Bruce Hoffman, Ohio University, is in residence from August 2010 –June 2011. Hoffman holds a Ph.D. in Sociology from the University of Washington. His

research lies at the intersection of the fields of sociolegal studies, science studies, social movements, and social theory. His current work on independent midwifery and birth activism in the United States investigates the complex and subtle ways in which law shapes social movements, and explores how activists use “science” as a strategic resource in their struggles. He also studies episodes in the production of criminological knowledge to explore the development of professional criminology in the United States and comprehend the significance of the reemergence of forensics to the field.  He teaches courses and conducts tutorials in criminological theory, law and society, science studies, and social theory, as well as an introductory course in sociology.

Eleonore Lepinard, University of Montreal, will be in residence from January –March 2011. Her research interests focus on gender and politics, feminist movements and feminist theory, equality and antidiscrimination policies, as well as multiculturalism in a comparative perspective. Her first book explains the constitutional reform introducing gender parity in electoral politics in France: L'égalité introuvable, la parité, les féministes et la République published by Presses de Sciences-po (Paris) in 2007. French feminists and female politicians believed that the invention of a new legal concept to redefine gender equality, the concept of parité (parity, equality in numbers), would ensure, after two centuries of political exclusion, the inclusion of French women within the political realm.  Since then, she has worked on the tension between women's rights and minority rights in the context of two political controversies: the "sharia" courts in Ontario, Canada, and the headscarf in public school in France.  She has also worked on antidiscrimination policies, especially ethnic diversity policies in the French workplaces.

Mark J. Osiel, University of Iowa College of Law will be in residence from May, 2010-December, 2010. He holds a J.D. and Ph.D. from Harvard University. Mark Osiel's writings have inspired several conferences and are assigned at many leading universities in North America and Europe, in a number of fields. His scholarship seeks to show how legal responses to mass atrocity can be improved by better understanding its organizational dynamics, revealed through comparison of historical and contemporary cases.  This research also explores the relation of empirical social explanation to liberal normative judgment of leaders, followers, and bystanders.  Osiel’s six volumes include Mass Atrocity, Collective Memory & the Law (1997), Obeying Orders: Atrocity, Military Discipline, and the Law of War (1999), Mass Atrocity, Ordinary Evil, and Hannah Arendt: Criminal Consciousness in Argentina's Dirty War (Yale Univ. Press, 2002), Making Sense of Mass Atrocity (Cambridge Univ. Press, 2009), The End of Reciprocity: Terror, Torture & the Law of War (Cambridge Univ. Press, 2009); and Collective Remedies for Mass Atrocity (forthcoming).
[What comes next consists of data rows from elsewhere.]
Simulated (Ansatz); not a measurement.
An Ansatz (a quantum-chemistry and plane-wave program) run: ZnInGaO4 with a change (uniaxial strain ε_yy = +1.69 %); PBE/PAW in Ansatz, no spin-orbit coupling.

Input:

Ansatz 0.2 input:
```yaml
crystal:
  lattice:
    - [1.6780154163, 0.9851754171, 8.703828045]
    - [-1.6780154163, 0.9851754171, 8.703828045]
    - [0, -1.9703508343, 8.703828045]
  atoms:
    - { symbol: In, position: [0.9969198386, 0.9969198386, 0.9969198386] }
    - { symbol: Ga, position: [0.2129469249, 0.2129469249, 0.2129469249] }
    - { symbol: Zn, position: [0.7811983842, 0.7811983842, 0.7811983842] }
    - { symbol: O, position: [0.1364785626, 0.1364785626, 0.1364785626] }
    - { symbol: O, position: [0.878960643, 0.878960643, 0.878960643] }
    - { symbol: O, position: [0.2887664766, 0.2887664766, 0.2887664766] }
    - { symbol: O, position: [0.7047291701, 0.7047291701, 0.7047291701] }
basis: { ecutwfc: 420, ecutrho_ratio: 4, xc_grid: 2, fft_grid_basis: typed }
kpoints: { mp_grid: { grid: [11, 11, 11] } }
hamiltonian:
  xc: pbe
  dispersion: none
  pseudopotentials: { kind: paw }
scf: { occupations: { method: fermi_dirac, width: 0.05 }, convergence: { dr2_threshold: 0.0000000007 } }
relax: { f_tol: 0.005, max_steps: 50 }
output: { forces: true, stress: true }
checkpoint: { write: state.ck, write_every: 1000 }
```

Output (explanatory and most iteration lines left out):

Christopher W. Schmidt, Chicago Kent College of Law, was been re-appointed for the full academic year. Christopher W. Schmidt holds a Ph.D. in the History of American Civilization from Harvard University, and a J.D. from Harvard Law School. He researches U.S. legal and constitutional history, with a focus on civil rights in the twentieth century; the relationship between intellectual history, social movements, and constitutional change; urban history and local government law. Currently, he is revising his dissertation, "Creating Brown v. Board of Education: Ideology and Constitutional Change, 1945-1955," for publication, and is working on two new projects: a constitutional history of the student sit-in movement of the 1960s, and a study of the interplay of historic preservation activity and law in Chicago's Lincoln Park neighborhood.

Lea Vandervelde, University of Iowa College of Law, is residence commencing Winter, 2011.  She is the Josephine R. Witte Professor of Law at the University of Iowa College of Law.   She writes in the fields of employment law, property law, legal history and constitutional law. She received her J.D. from the University of Wisconsin.Her research in the areas of labor and property highlights the nature of legal change over time. She draws her inspiration from history, cross-cultural observation, and legal realism. Her trio of articles, published in the Yale and Stanford law journals, demonstrates the significance of gender in the historical development of rules in contracts, torts, and constitutional litigation respectively. Other articles have explored cultural patterns in land use law and the 13th Amendment and law of slavery. In search of cultural comparisons, she has visited South Africa and the Three Gorges Dam of the Yangtse River in China, Mount Koya and Kyoto, Japan and Jaipur, India where she has been working with Kailash Satyarthi and an organization called the Global March to End Child Slavery.